Sudanese Amira Osman Hamed says she is prepared to be flogged to defend the right to leave her hair uncovered in defiance of a "Taliban"-like law. Photo: AFP
It’s getting to be an all too familiar story. Another Sudanese woman, Amira Osman Hamed, is being persecuted for failing to comply with strict laws governing women’s dress.
Hamed faces a trial and possible flogging for “indecent clothing” after a policeman arrested her for refusing to cover her hair with a hijab.
The case recalls that of Sudanese journalist Lubna Ahmed Al-Hussein who, in 2009, was fined for wearing trousers. Refusing to pay, she escaped a public flogging only when the Sudanese Journalists’ Union paid the fine on her behalf.
Amira Osman Hamed: ‘‘I’m Sudanese. I’m Muslim, and I’m not going to cover my head.’’ Photo: AFP
As mainstream Islam grows increasingly conservative, there is no doubt that the situation for many Muslim women, both in Sudan and elsewhere is deteriorating. Indonesia, for example, a once “moderate” country which has also been cracking down on women’s dress in recently years, is currently sparking international outrage for its plans to subject teenage schoolgirls to virginity tests.
According to Hamed, her arresting officer was so shocked to find her hair uncovered, he told her “You are not Sudanese. What is your religion?”

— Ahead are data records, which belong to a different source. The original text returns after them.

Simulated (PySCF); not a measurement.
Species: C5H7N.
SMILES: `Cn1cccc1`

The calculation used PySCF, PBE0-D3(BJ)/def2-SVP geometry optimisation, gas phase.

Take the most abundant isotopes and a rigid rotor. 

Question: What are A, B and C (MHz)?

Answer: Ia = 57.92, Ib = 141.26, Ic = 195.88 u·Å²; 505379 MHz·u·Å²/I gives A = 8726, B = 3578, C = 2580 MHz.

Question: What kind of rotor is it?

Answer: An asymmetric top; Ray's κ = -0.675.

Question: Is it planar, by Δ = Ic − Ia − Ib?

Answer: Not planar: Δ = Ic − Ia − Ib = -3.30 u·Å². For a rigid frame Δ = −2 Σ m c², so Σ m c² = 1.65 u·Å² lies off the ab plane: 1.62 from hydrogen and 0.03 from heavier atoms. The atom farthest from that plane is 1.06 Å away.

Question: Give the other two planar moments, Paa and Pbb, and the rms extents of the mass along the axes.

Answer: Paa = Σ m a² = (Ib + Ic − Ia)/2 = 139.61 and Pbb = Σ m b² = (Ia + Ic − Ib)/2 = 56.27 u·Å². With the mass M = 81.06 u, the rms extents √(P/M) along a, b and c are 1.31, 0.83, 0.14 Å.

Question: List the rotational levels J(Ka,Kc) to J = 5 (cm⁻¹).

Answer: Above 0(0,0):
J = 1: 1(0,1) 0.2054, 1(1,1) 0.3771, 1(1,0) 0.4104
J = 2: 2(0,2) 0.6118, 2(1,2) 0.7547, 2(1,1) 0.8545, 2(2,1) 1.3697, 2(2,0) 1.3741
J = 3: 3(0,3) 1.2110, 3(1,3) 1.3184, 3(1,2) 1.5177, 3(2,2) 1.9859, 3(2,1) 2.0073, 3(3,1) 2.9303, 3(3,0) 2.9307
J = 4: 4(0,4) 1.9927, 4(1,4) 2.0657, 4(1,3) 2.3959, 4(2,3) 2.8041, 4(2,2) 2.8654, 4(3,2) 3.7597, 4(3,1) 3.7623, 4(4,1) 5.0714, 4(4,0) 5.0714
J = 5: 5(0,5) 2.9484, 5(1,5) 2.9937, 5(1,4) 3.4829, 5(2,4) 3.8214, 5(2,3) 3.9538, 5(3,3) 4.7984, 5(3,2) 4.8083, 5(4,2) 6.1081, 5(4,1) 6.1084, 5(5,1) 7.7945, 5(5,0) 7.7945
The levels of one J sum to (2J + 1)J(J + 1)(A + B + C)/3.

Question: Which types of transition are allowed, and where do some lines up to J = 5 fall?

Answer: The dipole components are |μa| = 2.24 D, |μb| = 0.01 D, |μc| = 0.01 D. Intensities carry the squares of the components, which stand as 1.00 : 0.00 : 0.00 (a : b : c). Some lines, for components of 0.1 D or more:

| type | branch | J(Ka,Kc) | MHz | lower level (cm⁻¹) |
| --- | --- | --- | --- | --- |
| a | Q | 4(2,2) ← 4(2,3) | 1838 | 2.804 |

Her reply, that she is both Sudanese and a Muslim but nonetheless “won’t cover my head” highlights the intolerable pressure put on many Muslim women to comply with someone else’s standards of piety.
Ahmed’s words are a direct challenge both to the policeman and contemporary Muslim culture that dictates a woman must be covered in order to be a “good” Muslim.
For her part, Ahmed prefers to wear her hair in traditional Sudanese braids. But, judging by the policeman’s reaction, you’d think headscarves had been compulsory in Sudan for centuries and not just since the president Omar al-Bashir seized power in an Islamist-backed coup in 1989.
All of which shows just how quickly conservatism can change the face of a nation. There is no doubt that there is a disturbing emphasis put on women’s dress and behaviour and that this is increasing.
Modest dress, particulary the hijab is inextricably linked with Islam. Although ostensibly regarded as an individual expression of faith, it has become a fiercely political symbol.
While some Western governments seek to ban various forms of Muslim women’s dress including the headscarf, Muslim theocracies, with the aim of making religion as visible as possible, focus on the hijab as a means of promoting Islam, in the process exploiting a culture that is obsessed with female modesty and purity.
This endless tug of war between banning and enforcing hijab, as well as the West’s preference to cloak the issue in the language of “choice” actually detracts from the real question.
Why is modesty so highly prized and enforced in women but not in men when the Koran praises both “modest men” and “modest women”?
While modesty can as easily refer to humility as it can to dress and sexuality, the hijab requirement places women’s modesty front and centre at all times in a way men are exempt from.
Nothing has hindered women’s progress more than the cult of modesty. In the Muslim world it has sadly reached the point to where it is seen as the primary, if not only indicator, of a woman’s entire worth as a person.
It is the direct cause of phenomena such as honour killings, the restrictions on women’s’ freedom of movement and female genital mutilation; all cultural practices that predate the rise of Islam and which are designed to ensure women’s chastity prior to marriage.
This cultural preference for female virginity means women’s lives and their entire moral character are distilled to their modesty, reducing them to, in the words of Arab-American writer Mona Eltahawy, “their headscarves and hymens.”
In such a context is hijab ever really a free choice when women who refuse to cover their hair are derided as immodest and unashamed?
Amir Osmen Hamed’s bravery in standing up to the police is astounding but no less so is her declaration that she is a proud Muslim woman who refuses to cover her hair, a declaration that fiercely rejects the notion that modesty and hijab should be the markers of a woman’s faith and worth.
As long as modesty is extolled as the primary virtue of a woman and the obligation of every Muslim woman, then the tug of war between those who seek to ban hijab and enforce it will continue, with women, of course being caught in the middle.